Saturday, July 12, 2008

Academic freedom means never having to say you’re sorry, P.Z. Myers thinks

P.Z . Myers’ encouragement of theft and desecration of the Eucharist over at Pharyngula marks a new low point in the Death Valley that is internet atheism.

Myers not only encourages his readers to disrupt religious services, a crime in many U.S. jurisdictions, he endorses using deception with vicious intent to acquire a consecrated Host.

Every priest, deacon, and extraordinary minister of the Eucharist presumes in good faith that those who present themselves to receive Holy Communion are Catholics in a state of grace. Myers carelessly sows distrust among those who have done him no harm.

His dishonesty calls into question his dedication to truthful inquiry. Academic freedom ends where blatant mendacity begins.

His deception also renders untrustworthy any of his complaints about “death threats.” Even if he is receiving angry threats from seventeen-year-old zealots and albino Opus Dei monks, it is not a stretch to believe that some of his readers, having absorbed Myers' lesson that deception is noble in the service of their cause, are penning their own hoax missives in hopes of stoking the controversy.
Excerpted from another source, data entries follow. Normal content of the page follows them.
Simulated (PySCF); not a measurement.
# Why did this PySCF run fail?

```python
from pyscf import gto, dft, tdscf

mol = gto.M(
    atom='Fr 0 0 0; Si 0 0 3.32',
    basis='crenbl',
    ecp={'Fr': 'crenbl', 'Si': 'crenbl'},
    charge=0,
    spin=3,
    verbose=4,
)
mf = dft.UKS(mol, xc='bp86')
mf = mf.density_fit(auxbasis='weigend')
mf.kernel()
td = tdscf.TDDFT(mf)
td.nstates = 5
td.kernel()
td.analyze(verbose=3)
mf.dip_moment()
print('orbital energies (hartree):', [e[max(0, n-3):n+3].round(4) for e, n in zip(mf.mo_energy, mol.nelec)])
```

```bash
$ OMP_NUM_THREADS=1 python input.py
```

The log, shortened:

It is doubtful Myers will post any Catholic’s intelligent, well-written reply. It is a cheap trick of bloggers and newspaper columnists to take outrageous and indefensible stands and then report only the most outrageous responses from their most illiterate critics. This makes the original writer appear to be the voice of reason in the eyes of his own naïve supporters.

This is a lucrative tactic if one is paid on the basis of internet traffic.

This is not, however, a method productive of worthwhile public debate.

Not that there is reason to believe Myers thinks his atheism needs to be presented for public debate. Otherwise he would not be endorsing such Propaganda of the Deed.

He has lost his sympathy for his religious opponents, which is why he is so vile to them. This is to be expected, since he sneers at the Man who said "Love your enemies..."

But let’s imagine an analogous situation that might prick what’s left of Myers’ conscience. Say there is a nationwide chain of public reading libraries which freely make available to the public cheap copies of Darwin’s Origin of the Species and Myers’ friend Richard Dawkins’ The God Delusion. The library’s only caveats are that the books must be treated with respect and may leave the library only rarely and not without the authorization of the librarian.

Along comes Enoch Emery of the Church of Christ without Christ, whose blog reaches thousands of readers each day. Emery incites his enthusiasts to enter the library and hide a free copy on their person. “After smuggling it out,” he has ordered them, “burn it on YouTube while shouting claims that Darwin and Dawkins are Nazis who have no place in good society! Or send them to me at my office, and I'll do it for you!”

(Come to think of it: will Myers be accepting stolen Hosts mailed to his university office address on the grounds of academic freedom?)

Surely Myers cannot claim outrage would be unjustified at such an incident. Surely he would not see limited restraining force from the library staff as a just means to keep the library open and functioning.

Because of Enoch Emery’s fanatics, the library has to clamp down. Even though the economic costs of what is lost are nominal, the intangible costs are great.

Rather than focus on their own reading, the staff must scrutinize new visitors. Anyone who resembles an Emeryite falls under suspicion of the staff. Every time a book is successfully burned, the staff become more and more hostile to outsiders. Library patrons inundate Emery with complaints.

Suppose further this Enoch Emery then claims that such hostility, which he and his allies have encouraged, is further justification for more book burnings.

Is this bit of imaginative sympathy beyond Professor Myers?
I am not calling for Myers to be fired. Unlike Francis Beckwith, however, I think his university colleagues and his superiors at the University of Minnesota Morris and need to rebuke him, with disciplinary action if necessary.

Myers’ support for public dishonesty is unprofessional and undermines the prerequisites for academic inquiry. His endorsement of disrupting religious services is an unjustified threat to civil peace. Myers needs to be reminded of the standards of society.

His readers sure won't do it for him.